WASHINGTON — Funding, infrastructure development, changes in security and airline models— all are on the agenda for Krys Bart as she takes over the reins as chair of the American Association of Airport Executives. At the same time, a personal agenda item is to grow the association’s international scope, even to the point of exploring a ‘sister airport’ initiative similar to the Sister Cities International program. During the annual meeting of AAAE held here in June, Bart sat with AIRPORT BUSINESS to discuss issues facing the industry and her airport.
Bart serves as the executive director of the Reno-Tahoe Airport Authority and is the former assistant director at Norman Y. Mineta San Jose International Airport.

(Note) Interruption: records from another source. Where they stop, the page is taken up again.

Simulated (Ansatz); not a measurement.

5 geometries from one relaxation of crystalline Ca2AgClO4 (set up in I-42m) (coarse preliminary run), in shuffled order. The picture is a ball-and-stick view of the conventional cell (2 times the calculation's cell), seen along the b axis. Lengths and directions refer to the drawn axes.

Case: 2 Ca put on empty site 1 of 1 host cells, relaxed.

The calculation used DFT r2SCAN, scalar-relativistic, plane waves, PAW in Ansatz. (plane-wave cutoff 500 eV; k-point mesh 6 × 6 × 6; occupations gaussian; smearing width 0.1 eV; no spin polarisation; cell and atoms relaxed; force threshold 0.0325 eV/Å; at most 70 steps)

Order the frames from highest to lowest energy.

Following are edited excerpts of our interview ...
AIRPORT BUSINESS: It seems safe to assume that funding and reauthorization are at the top of your ‘to-do list’ for airports.
Bart: Without a doubt reauthorization will be the number one priority. It’s critical that we have AIP [Airport Improvement Program] re-established at least at the same level. It is equally critical that we increase the cap on passenger facility charges (PFCs).
Now, what would I like? I’d say blow the cap off and let each airport [determine the PFC level] based on their capital program. It’s unrealistic in the political climate in which we operate.
I think the $7.50 that we’re asking for is valid. When you put the numbers to what we have today and how long it’s been in effect, and you put in the multipliers and cost of living escalators, you come up to just about $7.50. It’s a totally reasonable number, and we will continue to work toward that number.
Congressman Oberstar today mentioned $6. Well, not too long ago Congressman Oberstar didn’t believe we need an increase. I’m very pleased to see his recognition at $6 – it’s a huge move, and I appreciate it. It’s just not far enough.
AB: The PFC debate in particular seems to be having trouble sticking with legislators. Where do you think it will end up?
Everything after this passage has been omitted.